Beginning a Study of Psalm 42 and Psalm 43

 

Psalm 42:1-8--As the deer pants for the water brooks, so pants my soul for You, O God. My soul thirsts for God, for the living God.  When shall I come and appear before God?  My tears have been my food day and night, while they continually say to me, Where is your God?  When I remember these things, I pour out my soul within me.  For I used to go with the multitude; I went with them to the house of God, with the voice of joy and praise, with a multitude that kept a pilgrim feast.  Why are you cast down, O my soul?  And why are you disquieted within me?  Hope in God, for I shall yet praise Him for the help of His countenance.  o my God, my soul is cast down within me; therefore I will remember You from the land of the Jordan, and from the heights of Hermon, from the Hill Mizar.  Deep calls unto deep at the noise of Your waterfalls; all Your waves and billows have gone over me. The Lord will command His lovingkindness in the daytime, and in the night His song shall be with me--a prayer to the God of my life.

 

A retired missionary who was trying to make ends meet received a crisp new ten dollar bill in a letter.  She was surprised, but as she read the letter her eyes were distracted by the movement of a shabbily dressed stranger leaning in front of the building.  Thinking he might be in greater financial stress than she, she slipped the bill in an envelope on which she penned “Don’t despair.”  The man tipped his hat, and smiled.  The next day he showed up at the door and handed her 60 dollars.  “Why?”  He replied: Don’t Despair paid five to one.  Well now that was the name of a horse. But I want you to see the reality of hope today.  There was a man on a raft for almost eighty days.  The thing that kept the man alive after his ship sunk was hope.  His lowest days were when he could see no hope and he could not see the possibility of being rescued or making it to the islands or coming into the shipping lanes and being found by one of the vessels on the trade routes.  His hope kept him alive.  Someone has said: “We can live forty days without food, eight days without water, four minutes without air, but only a few seconds without hope.”

 

As we approach Psalm 42 and 43, think over these questions:

1.    Can a Christian be discouraged or depressed?

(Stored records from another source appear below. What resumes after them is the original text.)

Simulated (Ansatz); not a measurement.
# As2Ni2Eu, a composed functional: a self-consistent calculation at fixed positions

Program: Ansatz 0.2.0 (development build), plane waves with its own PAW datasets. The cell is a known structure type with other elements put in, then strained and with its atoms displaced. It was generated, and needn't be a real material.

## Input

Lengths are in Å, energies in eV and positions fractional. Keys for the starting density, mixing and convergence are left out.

2.    Are their examples in the Bible of believers who were discouraged?

3.    What does an unsaved person normally do to overcome discouragement?

 

Psalms 42 & 43 point the way to hope & victory over discouragement and depression. The Psalmist suggests that some radical changes in outlook on life must take place.  Today, we will  give some practical reflections on the text as we consider one outlook change:

 

I. First Outlook Change:  Stop looking within yourself and start looking at God!

   A. The Problem:  The Psalmist was looking at himself to solve his problems (42:1-7)

         1. Note 51 personal pronouns (“I” 14 times, “me” 16 times, and “my” 21 times)

         2. Depression had occurred because his feelings had not been relieved (42:3).  Perhaps you have  heard     The psalm in a hotel room:

I’m alone Lord, alone, a thousand miles from home.  There’s no one here who knows my name except the clerk and he spelled it wrong, no one to eat dinner with laugh at my jokes, listen to my gripes, be happy with me about what happened today, and say that’s great.  Non one cares. There’s just this lousy bed and slush in the street outside between the buildings.  I feel sorry for myself and I’ve plenty of reason to.  Maybe I ought to say I’m on top of it, praise the Lord things are great but they’re not.  Tonight it’s all gray slush.

3.    Discouragement had come because his plans had not been fulfilled (42:4).  A 65 year-old recently retired man was sitting on his porch in Kentucky waiting for his social security check.  It came and then he thought that is all I am going to do now for the rest of my life.  He was discouraged, but since he was a Christian he took a pad of paper and began writing down all the gifts, all the blessings, all the talents, and everything he had going for him at age 65.  He even included his mother’s recipe for fried chicken in which she used eleven different herbs and spices.  Then he thought, I could go to the little restaurant in town and ask if they could use a cook, and I could cook my mother’s chicken.  It soon was the most popular item on the menu, and he opened his own restaurant in this small town, and I have been to that little restaurant.  Several years later, he sold that restaurant and the chain of restaurants started to a big corporation for millions of dollars, and then served as their public representative. His name was Harlan Sanders, and the company he sold was KFC.  With hope placed firmly in God, discouragement becomes victory. 

 

4.    Frustration occurred as questions were not answered (42:5-7)

The Psalmist admits that he was so busy looking at himself that he forgot to look at God.  This even happened to Elijah (I Kings 19:4).  There are times when we should examine ourselves, but it is dangerous to do that too much.  Even nature’s beauty failed to give the Psalmist peace as he was drowning in his own trials and troubles (42:6-7)

 

            B. The Solution: Daily look at God and to God (42:8)

  1.    When Jesus looked at nature, He saw the Father’s love and care (Matt. 6:24-34)

 

                2. The Psalmist finally remembers that God is with Him day and   night, and that God must truly be the “God of my life.” (42:8)

The most important thing about any difficult experience is not that we get out of it, but what we get out of it.  If we are thirsting after God, and not just His help and deliverance, then the experience that could cause us depression will actually build us up.  Instead of complaining, we will be praying and praising God.  Life will not be a mirror in which we see only ourselves, it will be a window through which we see God.  And this starts at conversion.  John Wesley accepted Christ with some Moravians, and yet he did not have the joy that he felt he should have.  He knew he was saved by faith in Christ, but the joy he saw in others was not his.  He eventually went to Germany to study with the brethren there, and it was there that the joy of the Lord became his strength. It was there that he let go of being self-centered—how does it all help me, to being God centered—serving God brought the joy. 

It will for you also.   More tomorrow on Psalm 42 & 43 . . .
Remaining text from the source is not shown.